TPG has sold the last of its stake in British department store group Debenhams, ending of one of UK business’ most controversial dalliances with private equity.
TPG sold a block of just over 120 million shares yesterday to an unamed buyer, equivalent to a 9.34 percent stake, for around £96 million (€106 million; $158 million).
Overall TPG made between £480 million and £500 million in profit from the Debenhams investment, a source close to the situation confirmed.
Along with CVC Capital Partners and Merrill Lynch Private Equity, TPG invested £600 million of equity in May 2004 to delist Debenhams from the London Stock Exchange for a total deal value of £1.9 billion.
The firms returned around £1.3 billion to shareholders through two recapitalisations during their ownership, making the deal one of the most lucrative UK buyouts ever at that time. However, it also made Debenhams a poster-child for the private equity “quick –flip”, as when the three sponsors floated it just two years after taking it private, it was saddled with debts of £1.9 billion.
Merrill Lynch sold its stake in Debenhams in March 2008, while CVC sold its stake this summer.
Debenhams’ share price leapt when news of the sale broke yesterday to 85 pence per share from 81 pence per share. At press time this morning it was trading at around 83 pence per share.
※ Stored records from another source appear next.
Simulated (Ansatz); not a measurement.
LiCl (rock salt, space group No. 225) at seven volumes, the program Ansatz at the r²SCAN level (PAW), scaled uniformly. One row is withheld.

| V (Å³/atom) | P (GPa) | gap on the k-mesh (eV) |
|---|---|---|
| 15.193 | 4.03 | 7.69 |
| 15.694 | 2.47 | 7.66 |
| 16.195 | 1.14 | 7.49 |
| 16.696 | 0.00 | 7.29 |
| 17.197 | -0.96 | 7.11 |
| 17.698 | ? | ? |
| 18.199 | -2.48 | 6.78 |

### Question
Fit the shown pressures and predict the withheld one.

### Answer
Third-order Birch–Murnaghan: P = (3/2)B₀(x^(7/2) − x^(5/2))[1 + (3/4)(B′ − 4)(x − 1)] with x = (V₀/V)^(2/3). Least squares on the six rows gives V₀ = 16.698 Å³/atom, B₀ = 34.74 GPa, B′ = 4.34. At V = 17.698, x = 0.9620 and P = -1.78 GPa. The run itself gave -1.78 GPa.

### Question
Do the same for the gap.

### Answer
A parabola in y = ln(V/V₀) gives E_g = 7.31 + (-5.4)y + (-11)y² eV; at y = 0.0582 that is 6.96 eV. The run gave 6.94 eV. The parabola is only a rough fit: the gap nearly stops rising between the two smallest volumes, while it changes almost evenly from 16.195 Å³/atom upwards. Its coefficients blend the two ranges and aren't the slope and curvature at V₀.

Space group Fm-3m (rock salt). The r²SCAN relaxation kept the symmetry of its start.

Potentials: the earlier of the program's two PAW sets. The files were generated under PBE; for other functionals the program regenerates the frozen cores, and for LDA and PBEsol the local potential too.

TPG was ranked as the largest private equity firm in the world in this year’s PEI 300, having raised more than $52 billion in the last five years. It is led in the UK by managing partner Philippe Costeletos.
The TPG exit comes at a time when many private equity firms are looking to take advantage of the realtive health of the public markets by preparing portoflio companies for IPO. In Australia TPG is preparing department store chain Myer Group, which it bought in 2006, for an IPO which could, says analysts, value the group at around A$2 billion.